I make work that is self-structured. I paint a scene that gives my account, sometimes through fable, sometimes through fact. I use metaphors and symbols – not as some perverse puzzle that I seek pleasure in posing – but to quietly breed something unexpected. My most recent paintings are manufactured through trials and tickles that frame up my personalized street-smarts codex (clout, grind, squid-inking, impotence, layaway, racket…). Each of these is a keystone, which serves as a perverse umbrella that presides over the painting. Side components support the main star(s) through somewhat common associations. The multiples (arrowheads, coins) represent mobilization. They fly away or towards their targets in overactive arches. They are alive, but are essentially agents for the uses of others. The second fiddles (millipedes, figure on a hook) sit on guard, tracing those movements. They are gestures, not bold enough to act, but ultimately more potent as figures for change, or icons.

The starring roles are played by boogers. There were booger dances once. Crashing down upon every social gathering the tsu’nigadu’li, or ‘many persons’ faces covered over,’ would force vigilance upon their tribe through choreographed chaos. The existence of this ritual was new information to me, but the intent was something that I have always promoted within myself. I welcome the crow that strikes at me at the moment of peak happiness. I leave my windows open for it because I do not want to get too comfortable; it is prudent to stay mindful. My Cherokee ancestors employed these dancers to don their masks and hassle the tribe as a reminder of impending distresses. I revere the booger masks in my paintings for the same reason.
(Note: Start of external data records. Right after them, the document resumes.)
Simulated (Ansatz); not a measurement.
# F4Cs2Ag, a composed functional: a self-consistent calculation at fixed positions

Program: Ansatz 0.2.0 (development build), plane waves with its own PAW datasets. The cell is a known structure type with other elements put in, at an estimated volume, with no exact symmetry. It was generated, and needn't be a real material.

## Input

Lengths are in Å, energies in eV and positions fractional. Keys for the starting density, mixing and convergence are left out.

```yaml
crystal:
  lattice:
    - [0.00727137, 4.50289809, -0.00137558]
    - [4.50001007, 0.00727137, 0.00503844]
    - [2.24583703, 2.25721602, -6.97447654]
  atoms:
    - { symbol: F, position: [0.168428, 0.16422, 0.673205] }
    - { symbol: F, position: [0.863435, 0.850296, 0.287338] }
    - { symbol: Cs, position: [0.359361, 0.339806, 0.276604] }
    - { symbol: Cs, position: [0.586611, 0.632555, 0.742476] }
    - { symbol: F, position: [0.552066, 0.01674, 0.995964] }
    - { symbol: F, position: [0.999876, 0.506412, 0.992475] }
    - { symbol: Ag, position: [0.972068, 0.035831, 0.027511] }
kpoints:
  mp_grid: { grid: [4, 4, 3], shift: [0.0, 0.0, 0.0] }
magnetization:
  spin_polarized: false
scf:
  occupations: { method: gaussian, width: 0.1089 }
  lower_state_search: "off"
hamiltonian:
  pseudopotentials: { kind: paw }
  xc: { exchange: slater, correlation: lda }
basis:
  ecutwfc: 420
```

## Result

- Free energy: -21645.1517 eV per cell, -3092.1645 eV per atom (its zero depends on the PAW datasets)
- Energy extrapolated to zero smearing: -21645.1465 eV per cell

It is simultaneously destructive and constructive, an Amor fati. The booger mask is an exemplary emblem of my ideal street-smart model. Each infraction or exaltation enacted by or upon me is a lesson fertile for future use, and for the strengthening of capability muscle (grit). Utilizing each experience gifts another notch to sculpt into an arrowhead, or an imprint to pound into the facade of my own mask. Or, I suppose, a squirt of cad red for my next painting. But ultimately, it is belief in what I already have.